That would be Salt Water Taffy.
I got turned onto this series by my co-worker who would rave about the lush heavy lineworks and the overrall sense of adventure that seems to permeate each and every page.
I was lucky enough to meet up with Salt Water Taffy creator Matt Loux at the Toronto Comic Art Festival, our interview (with questions from my co-worker, who felt she’d go ‘all screaming fan girl on him’ should she meet him) is below.
Pete DeCourcy: If you could, describe Salt Water Taffy.
Matt Loux: Salt Water Taffy is an all ages series. It’s about two young brothers, Jack and Benny, and they’re on a summer long vacation to a mysterious seaside town in Maine called Chowder Bay. It’s all about the different adventures they get into in this town. They encounter sea monsters, or ghost stories, some treasure hunts and that sort of thing. It’s an ongoing series. There’s three volumes out right now with the fourth and fifth on the way.
PD: Since you have an older brother, how much of that relationship is the basis for Jack and Benny?
ML: Definitely a lot of it. Especially the root of it and even the look of the characters is based on my brother and me when we were kids. I’m a younger brother and my brother Jesse is about two years older than me but that’s just a kind of a starting point though. I’d say that we definitely had that sort of an adversarial relationship when we were that age. And when you’re on a vacation, you’re forced to be each others friend and hang out with each other whether you like each other or not, it always happens. There can always be a little clashing as it is with the characters in the book. So there’s definitely a lot of me and my brother in that.
PD: So Jack and Benny, the names, is that an homage to Jack Benny?

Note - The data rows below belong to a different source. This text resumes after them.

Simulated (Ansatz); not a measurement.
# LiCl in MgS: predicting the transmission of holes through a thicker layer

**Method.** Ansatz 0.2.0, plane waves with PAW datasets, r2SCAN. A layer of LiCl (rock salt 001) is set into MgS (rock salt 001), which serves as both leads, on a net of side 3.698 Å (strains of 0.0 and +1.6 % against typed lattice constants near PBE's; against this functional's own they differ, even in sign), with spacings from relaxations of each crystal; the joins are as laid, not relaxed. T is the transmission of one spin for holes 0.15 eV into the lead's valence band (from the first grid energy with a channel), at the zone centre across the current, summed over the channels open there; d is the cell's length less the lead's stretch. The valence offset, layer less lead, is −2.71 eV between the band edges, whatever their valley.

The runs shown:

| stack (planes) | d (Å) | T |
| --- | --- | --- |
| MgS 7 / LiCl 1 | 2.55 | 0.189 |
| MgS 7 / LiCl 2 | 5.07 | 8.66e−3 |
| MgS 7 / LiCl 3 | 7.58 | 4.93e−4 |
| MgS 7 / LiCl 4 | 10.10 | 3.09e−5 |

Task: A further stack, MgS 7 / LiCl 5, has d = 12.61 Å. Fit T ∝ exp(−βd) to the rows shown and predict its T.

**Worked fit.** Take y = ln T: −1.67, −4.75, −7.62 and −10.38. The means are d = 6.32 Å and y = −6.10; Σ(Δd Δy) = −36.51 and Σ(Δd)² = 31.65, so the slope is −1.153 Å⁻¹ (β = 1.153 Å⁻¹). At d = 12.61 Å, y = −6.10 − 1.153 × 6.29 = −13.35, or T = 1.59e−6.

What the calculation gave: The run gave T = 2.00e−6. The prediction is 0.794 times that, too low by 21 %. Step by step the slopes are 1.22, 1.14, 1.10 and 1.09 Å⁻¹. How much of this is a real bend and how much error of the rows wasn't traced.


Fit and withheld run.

ML: Yes, it is. It’s kind of an organic homage, because I originally wanted to name the younger brother Benny and I figured I should just name the older brother Jack. It’s a little bit of an homage because I grew up watching, loving the old comedians – Jack Benny, Bob Hope, the Road movies. I love that stuff – the Marx Brothers and it’s kind of funny, because that was comedy to everybody then but it really speaks to kids I think. Even now kids love Marx Brothers. I loved that stuff. It was some of the first comedy I ever watched, that old stuff.
PD: Aside from the covers for the trades, SideScrollers, F-Stop, they are all in black and white. Have you ever thought about re-releasing some of these comics in colour?
ML: I would like to and if anyone else agrees with that, they should ask my publishers. A lot of it is that it’s expensive to do colour. We’re a small company but I would love to do it in colour someday. We’ve definitely thought about doing that. In the future that might actually happen. If you are interested in seeing Salt Water Taffy in colour write Oni Press and demand it. I actually do enjoy artistically working in black and white.
ML: I really like the juxtaposition of the very bold line characters and cartoony characters with these really lush backgrounds of Maine. I really try to make it feel like the northeast, and feel like Maine specifically. I really try to do some nice, detailed backgrounds. I’m a really big fan of Osamu Tezuka and he did that. He’s the master of these really great cartoony characters with gorgeous backgrounds. I think that’s definitely on my mind when I do that.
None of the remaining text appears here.